An open API service indexing awesome lists of open source software.

https://github.com/xxroloxx/container-runtime

Linux container runtime from scratch
https://github.com/xxroloxx/container-runtime

containers linux virtualization

Last synced: 3 months ago
JSON representation

Linux container runtime from scratch

Awesome Lists containing this project

README

        

# Linux Container Runtime From Scratch

[![License](https://img.shields.io/badge/license-MIT-blue.svg)](https://opensource.org/licenses/MIT)

A lightweight container runtime implemented in Rust from scratch.

## Table of Contents

- [Introduction](#introduction)
- [What are Linux Containers?](#what-are-linux-containers)
- [How are Linux Containers Implemented?](#how-are-linux-containers-implemented)
- [Architecture](#architecture)
- [Installation](#installation)
- [Dependencies](#dependencies)
- [Usage](#usage)
- [Debugging](#debugging)
- [License](#license)

## Introduction

This is a simple implementation of the linux container runtime from scratch in Rust.

## What are Linux Containers?

Linux containers, often referred to as LXC or Docker containers,
are a lightweight and portable solution for packaging, distributing,
and running applications. They provide a consistent environment for
applications to run across different computing environments.

### How are Linux Containers Implemented?

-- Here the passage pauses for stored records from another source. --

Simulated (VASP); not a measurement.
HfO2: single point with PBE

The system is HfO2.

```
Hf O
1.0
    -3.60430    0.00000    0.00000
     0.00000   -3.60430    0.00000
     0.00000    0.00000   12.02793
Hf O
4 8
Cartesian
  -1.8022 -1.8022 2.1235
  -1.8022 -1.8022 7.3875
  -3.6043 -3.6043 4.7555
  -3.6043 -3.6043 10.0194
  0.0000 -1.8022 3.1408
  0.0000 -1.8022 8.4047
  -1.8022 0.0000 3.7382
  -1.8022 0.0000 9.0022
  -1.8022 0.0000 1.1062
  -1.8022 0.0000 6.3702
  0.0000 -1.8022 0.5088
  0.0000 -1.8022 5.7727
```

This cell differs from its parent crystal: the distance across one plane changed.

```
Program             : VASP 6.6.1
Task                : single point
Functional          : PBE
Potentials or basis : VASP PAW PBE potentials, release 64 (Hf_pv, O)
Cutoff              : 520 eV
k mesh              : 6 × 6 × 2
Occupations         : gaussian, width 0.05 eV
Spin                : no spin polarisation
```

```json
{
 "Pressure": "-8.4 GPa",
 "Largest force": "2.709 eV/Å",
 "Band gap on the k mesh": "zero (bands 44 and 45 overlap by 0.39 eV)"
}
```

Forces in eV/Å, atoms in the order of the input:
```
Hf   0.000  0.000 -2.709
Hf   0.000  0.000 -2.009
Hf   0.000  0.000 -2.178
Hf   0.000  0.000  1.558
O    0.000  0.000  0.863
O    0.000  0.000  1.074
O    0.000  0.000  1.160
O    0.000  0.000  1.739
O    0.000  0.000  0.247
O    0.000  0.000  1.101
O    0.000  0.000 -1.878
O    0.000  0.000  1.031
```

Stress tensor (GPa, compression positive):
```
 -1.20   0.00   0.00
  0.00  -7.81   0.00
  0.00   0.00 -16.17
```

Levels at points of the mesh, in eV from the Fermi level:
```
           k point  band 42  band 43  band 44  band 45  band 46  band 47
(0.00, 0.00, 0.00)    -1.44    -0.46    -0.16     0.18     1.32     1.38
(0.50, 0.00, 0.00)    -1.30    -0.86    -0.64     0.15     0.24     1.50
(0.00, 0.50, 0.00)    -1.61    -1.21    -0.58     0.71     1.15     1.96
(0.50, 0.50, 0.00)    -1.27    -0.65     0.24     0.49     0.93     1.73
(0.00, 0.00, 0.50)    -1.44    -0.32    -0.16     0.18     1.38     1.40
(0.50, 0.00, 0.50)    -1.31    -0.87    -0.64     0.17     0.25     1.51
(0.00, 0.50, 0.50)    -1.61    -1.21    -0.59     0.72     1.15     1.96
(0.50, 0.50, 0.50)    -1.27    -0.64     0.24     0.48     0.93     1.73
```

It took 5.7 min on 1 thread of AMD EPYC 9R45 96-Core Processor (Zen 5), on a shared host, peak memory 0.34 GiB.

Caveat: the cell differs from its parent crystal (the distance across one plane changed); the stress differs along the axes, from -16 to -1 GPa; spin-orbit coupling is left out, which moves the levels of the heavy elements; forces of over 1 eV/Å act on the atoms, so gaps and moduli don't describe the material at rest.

The main feature that allows us to create containers are namespaces - which at the kernel level allow to separate the process from the outside environment.
There are different kind of namespaces such as:

- PID - maps the id's of the processes from the host enviroment to the container environment
- Network - isolates network stack in the container
- Mount - isolates mount points from the host system
- UTS - isolates hostname
- UID - isolates user from the host
- Cgroup - isolates the cgroups from the host

At the moment of writing the containers are isolated with the PID, Mount, Network, UTS and UID namespaces.

When container is started by itself it starts in an empty directory without any processes and usefull binaries.
To make containers more usable the concept of images is intruduced

### Images

Container image is nothing more than a schema of what to do to prepare the container before its start.
This usually includes copying files from the host system and installing third-party binaries.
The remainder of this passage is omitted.